Seventy-eight feet. That’s a key number when it comes to the ability of teachers to interact with — and influence — the colleagues around them, according to a research paper by James Spillane, professor of learning and organizational change at Northwestern University, and Matthew Shirrell, assistant professor of educational leadership and administration at George Washington University.

The researchers spent four years studying 14 elementary schools in a Midwestern suburb with a total of 6,000 students to discover just how the distribution of classrooms affected teacher-to-teacher interactions. The answer, they found: Classroom alignment makes a huge difference.

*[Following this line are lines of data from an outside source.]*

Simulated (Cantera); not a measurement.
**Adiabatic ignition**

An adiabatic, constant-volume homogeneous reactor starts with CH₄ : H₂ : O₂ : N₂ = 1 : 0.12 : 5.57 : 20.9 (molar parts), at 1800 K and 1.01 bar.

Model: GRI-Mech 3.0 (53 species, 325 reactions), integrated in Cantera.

“Proximity matters,” Spillane says. “The elephant in the schoolhouse is the very obvious thing that space matters, and we take it for granted.”

While schools and districts have formal meetings for teachers working in the same grade level or on the same subject, Spillane says, happenstance conversations may prove just as important for improving instruction. “Something comes up when you are teaching a lesson and you need to ask somebody about it, and then you bump into someone in the hallway,” he says. “It was a needed interaction.”

That’s where the 78 feet comes in. The study found that for a pair of school staffers with a 30 percent chance of interacting during the day, moving them 78 feet farther apart in the building decreased the chance of interaction to 19 percent. Another 78 feet dropped the chance of interaction to 11 percent.

To figure this out, Spillane says, the researchers had to look not just at raw distances but also at functional work zones, overlapping teacher traffic patterns, and entry and exit points to classrooms and buildings. Using geographic information system software, the researchers overlaid school floor plans with satellite images and traced walking routes through the corridors, producing maps showing key points where teachers overlapped. They then determined staff members’ “functional zones” — the areas of the building they were most likely to visit — and tracked the likelihood of interactions between teachers based on location.

It took a lot of data crunching to determine what many teachers already knew: Proximity was the main reason they had meaningful interactions with colleagues on instruction.

“I’m right next door to one of my [colleagues], our kindergarten team is kinda spread out, but I’m right next door to [teacher] and she teaches kindergarten,” the report quotes one teacher as saying. “She’s amazing at math too. And so, she’s a given that I always, I always go to her first.”

To maximize this proximity, even in schools with a traditional “egg crate” design of long hallways lined with self-contained classrooms, Spillane and Shirrell say that thoughtful classroom assignments and functional space layout can help overcome these limitations.

Principals, Spillane says, should put their best teachers in close proximity to those who need the most support. “When making assignments, think about how you can maximize interactions between the best teachers and the weaker teachers so you can promote development and knowledge,” he says.

He also suggests getting creative with functional work zones — for example, changing the location of teacher lounges or offices, moving copy machines and other shared-use spaces, or forcing the use of different entry and exit points to change teacher traffic patterns.

“The big take-home for school principals and leaders is don’t ignore the obvious,” Spillane says. “When you assign teachers, don’t just think about grade level, but where the classroom is and who they are likely to interact with.”